A little over 20 years ago an ambitious documentary called “Soul in the Hole” hit theaters. It didn’t exactly hit HARD though. It was only screened in six locations and netted about $30,000 domestically, which wouldn’t have even covered the production costs. That was hardly the point. Screening any movie in theaters makes it eligible for various awards and ceremonies, and it did actually snag one that I’ve never heard of until now — Independent Spirit’s “Truer Than Fiction” award. It made the rounds of all the big (Cannes) and small film festivals, being screened and seen by as many people as possible, and once it accrued enough acclaim international screening and television deals were secured, which may have finally enabled the filmmakers to break even on the project.

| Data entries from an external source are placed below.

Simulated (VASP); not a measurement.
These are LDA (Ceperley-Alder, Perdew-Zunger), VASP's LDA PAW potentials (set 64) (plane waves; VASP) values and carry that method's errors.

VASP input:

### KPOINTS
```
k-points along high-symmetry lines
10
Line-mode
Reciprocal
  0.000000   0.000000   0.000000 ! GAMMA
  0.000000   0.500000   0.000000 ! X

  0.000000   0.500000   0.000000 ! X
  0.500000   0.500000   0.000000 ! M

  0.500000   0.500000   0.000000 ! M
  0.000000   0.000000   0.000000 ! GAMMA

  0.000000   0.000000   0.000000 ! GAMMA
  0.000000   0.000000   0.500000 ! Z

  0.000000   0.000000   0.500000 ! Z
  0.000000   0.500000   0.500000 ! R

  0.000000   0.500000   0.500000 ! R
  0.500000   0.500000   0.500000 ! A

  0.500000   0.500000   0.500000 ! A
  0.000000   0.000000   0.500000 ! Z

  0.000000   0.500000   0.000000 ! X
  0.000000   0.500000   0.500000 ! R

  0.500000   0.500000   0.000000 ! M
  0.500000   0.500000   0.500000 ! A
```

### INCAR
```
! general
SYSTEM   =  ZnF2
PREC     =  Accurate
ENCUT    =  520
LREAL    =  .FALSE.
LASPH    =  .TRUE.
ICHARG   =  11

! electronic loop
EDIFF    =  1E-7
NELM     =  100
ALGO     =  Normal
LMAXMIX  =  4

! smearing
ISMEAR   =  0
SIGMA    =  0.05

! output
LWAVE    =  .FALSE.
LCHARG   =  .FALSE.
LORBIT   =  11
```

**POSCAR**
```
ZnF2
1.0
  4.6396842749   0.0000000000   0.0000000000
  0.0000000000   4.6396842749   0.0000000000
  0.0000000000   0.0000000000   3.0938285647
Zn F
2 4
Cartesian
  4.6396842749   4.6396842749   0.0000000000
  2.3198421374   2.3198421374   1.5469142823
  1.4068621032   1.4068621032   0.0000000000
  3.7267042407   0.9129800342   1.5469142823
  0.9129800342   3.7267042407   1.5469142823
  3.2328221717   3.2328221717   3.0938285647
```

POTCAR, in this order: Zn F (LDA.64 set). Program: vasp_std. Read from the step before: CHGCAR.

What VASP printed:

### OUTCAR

What even is “Soul in the Hole” though and why am I bringing it up in the first place? The reason is I stumbled into the film backwards. Soundtracks usually follow movies but in this case I picked up “Soul in the Hole” in July 1997 without any chance then or any time soon to see the film, and little concern about whether or not I even would. It’s not that the subject of the film didn’t intrigue me – basketball dreams on the mean streets of Brooklyn – but I knew that my slice of the Midwest wasn’t going to be one of those six theaters the film was shown in. This soundtrack didn’t need me to see the movie first to be hyped for it though. The list of artists was like hip-hop’s version of the NBA All Star game – M.O.P., Organized Konfusion, Big Pun, Wu-Tang Clan, Cocoa Brovaz and Common just to name a few. While some movie soundtracks make a token effort to include rap songs to appeal to a broader audience, this one matched its Brooklyn b-ball theme by keeping it hip-hop from beginning to end.
The fact that the soundtrack came out through Loud Records via Relativity no doubt helped push things along, as Loud’s bonafide hip-hop credentials in the 1990’s dated all the way back to Wu-Tang Clan’s debut album. In fact this album helped push along more Loud artists that were blowing up. Xzibit had made a splash with Tha Alkaholiks and King Tee before his 1996 debut “At the Speed of Life,” but the Mel-Man produced “Los Angeles Times” was a firm reminder that he wasn’t going anywhere. In fact the song was so hot it found second life as the second single off his sophomore LP.
“MC’s get f—-d up, chopped like Braveheart
Don’t start what you can’t finish, serious bidness
Down La Seneca to bust a left on Venice
where you can find me and mines — Los Angeles Times
Where every other day I’m taking the hat off my head
Givin respect to the dead, and avoid havin the same thing
said about me, Xzibit stand underground
like the roots of a tree, watered three times a day
Forty ounce Olde E, like a magnifying glass
making it easier to see, the Mister X to the Z”
It took a little longer for the No I.D. laced “High Expectations” to get additional exposure, but Common’s track did eventually wind up on his compilation album “Thisisme Then: The Best of Common.” That title was apt. This is definitely the best of Lonnie Rashid Lynn at his lyrical peak.
The soundtrack just barely predates Big Pun’s first commercial single – in fact there’s only a one week difference – but it’s still technically the first time Pun was presented by Loud as a solo artist to the world. While “I’m Not a Player” and the remix featuring Joe were the songs that put Pun on the map globally, “You Ain’t a Killer” was more emblematic of the hardcore hip-hop that would later be found on “Capital Punishment.”
In many ways you could look at “Soul in the Hole” as more compilation than soundtrack, as other than the title track and perhaps Dead Prez’ “The Game of Life (Score)” the basketball theme of the documentary is not overtly evident in the musical selection. You might even ask what Los Angeles has to do with Brooklyn per Xzibit’s inclusion and fair enough if you did. So if we look at it on the basis of being a compilation instead of a soundtrack, it’s still a damn good compilation, and a chance to hear “rare” songs like Mobb Deep’s “Rare Species” you won’t find anywhere else.
To be fair though not every song on here is a gem. In fact at the time I remember being sorely disappointed by Wu-Tang Clan’s “Diesel,” despite a typically insane rap/rant from Ol’ Dirty Bastard about the government being out to kill him and his baby momma trying to use him like a pawn in a chess game. It’s classic but the production certainly isn’t. RZA allegedly produced it but I prefer to think he shopped it out and slapped his name on it.
Still if you can get through the few disappointments there’s a lot to like on “Soul in the Hole” including obscure hip-hop acts like Darc Mind (“Visions of Blur”) who do just as well as their more well known counterparts like O.C. (“Your Life”). On a list of must own albums this one wouldn’t make the cut, but if you narrowed the list to must own rap soundtracks, it would easily be in the top 10.